The Norwegian polar institute buys its jet fuel from Denmark?! I knew they are supposed to be close buddies, but that was a surprise.
The ship is coming from Denmark. The cost of transporting the fuel on that ship across the ocean is probably miniscule compared to the cost of dragging it over land from the ship to the airstrip. Moving heavy things by ship is remarkably cost-efficient, a few dollars per ton to move something across the planet. Getting it that last few miles from ship to customer is where the real costs start.
Most of the cargo doesn't come from Norway. We try to ship as much as possible from vendors directly to the ship, and not via Northern Norway where the entities involved are located.
Denmark then becomes ideal as we are close with the Danes politically and it's already a shipping hub.
We could have used Cape Town, but it would be harder to have control. Very little cargo fits on these planes and the flights are extremely expensive. We operate a satellite ground station there used for critical missions.
> Moving heavy things by ship is remarkably cost-efficient
This assumes you have sending a huge tanker full of fuel.
When you have a smaller ship to send a handful of barrels of fuel I guess the calculation changes. If not, everybody would be sending fuel in small ships in barrels.
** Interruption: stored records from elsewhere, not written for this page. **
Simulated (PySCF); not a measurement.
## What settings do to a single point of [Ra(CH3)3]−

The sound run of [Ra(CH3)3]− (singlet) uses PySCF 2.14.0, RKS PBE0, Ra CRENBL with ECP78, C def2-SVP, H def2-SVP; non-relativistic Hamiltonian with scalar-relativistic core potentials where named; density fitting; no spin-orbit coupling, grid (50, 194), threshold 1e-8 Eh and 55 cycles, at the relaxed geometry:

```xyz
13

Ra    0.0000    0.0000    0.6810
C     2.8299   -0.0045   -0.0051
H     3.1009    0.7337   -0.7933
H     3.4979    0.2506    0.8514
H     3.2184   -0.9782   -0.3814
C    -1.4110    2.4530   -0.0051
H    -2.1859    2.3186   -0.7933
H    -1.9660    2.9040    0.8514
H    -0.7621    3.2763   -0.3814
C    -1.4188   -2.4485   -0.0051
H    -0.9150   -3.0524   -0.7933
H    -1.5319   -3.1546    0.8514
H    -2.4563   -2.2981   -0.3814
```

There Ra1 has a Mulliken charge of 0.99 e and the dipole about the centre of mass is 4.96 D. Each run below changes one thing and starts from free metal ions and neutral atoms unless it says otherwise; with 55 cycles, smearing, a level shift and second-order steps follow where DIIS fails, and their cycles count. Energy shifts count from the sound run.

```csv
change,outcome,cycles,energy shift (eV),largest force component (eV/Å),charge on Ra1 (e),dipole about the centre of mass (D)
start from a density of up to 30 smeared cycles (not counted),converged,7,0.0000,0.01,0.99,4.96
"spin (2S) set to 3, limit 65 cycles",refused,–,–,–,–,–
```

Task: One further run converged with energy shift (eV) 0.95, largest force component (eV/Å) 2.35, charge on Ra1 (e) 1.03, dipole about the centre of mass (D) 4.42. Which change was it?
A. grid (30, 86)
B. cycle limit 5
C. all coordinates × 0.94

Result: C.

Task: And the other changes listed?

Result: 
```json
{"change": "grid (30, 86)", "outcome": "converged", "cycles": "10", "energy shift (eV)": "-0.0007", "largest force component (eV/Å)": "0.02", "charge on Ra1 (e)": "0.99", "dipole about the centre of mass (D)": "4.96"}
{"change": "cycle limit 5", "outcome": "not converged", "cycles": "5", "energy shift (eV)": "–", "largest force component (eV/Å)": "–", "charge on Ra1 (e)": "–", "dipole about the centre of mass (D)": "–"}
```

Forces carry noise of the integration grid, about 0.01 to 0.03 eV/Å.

The ship carries all the supplies not just the fuel and since the fuel needs to be transported across land on a tracked vehicle it's easier to do that in barrels than to have a specialty sled made and maintain a tank on the slowly shifting glacier.
Another nuance is likely environmental. They probably could transport the fuel in a big tank and then offload it to smaller containers, but that is a bulk fueling procedure that could go wrong/leak/spill. It is environmentally safer to transport fuel in closed containers all the way to the final destination.
There's tons of reasons traditional tanked shipping makes little sense. Volume, they're going to get quite a bit of fuel but it's still a tiny amount compared to the volume of a tanker. They're also sending down a lot of non liquid cargo, so being able to send it all on one ship makes sense.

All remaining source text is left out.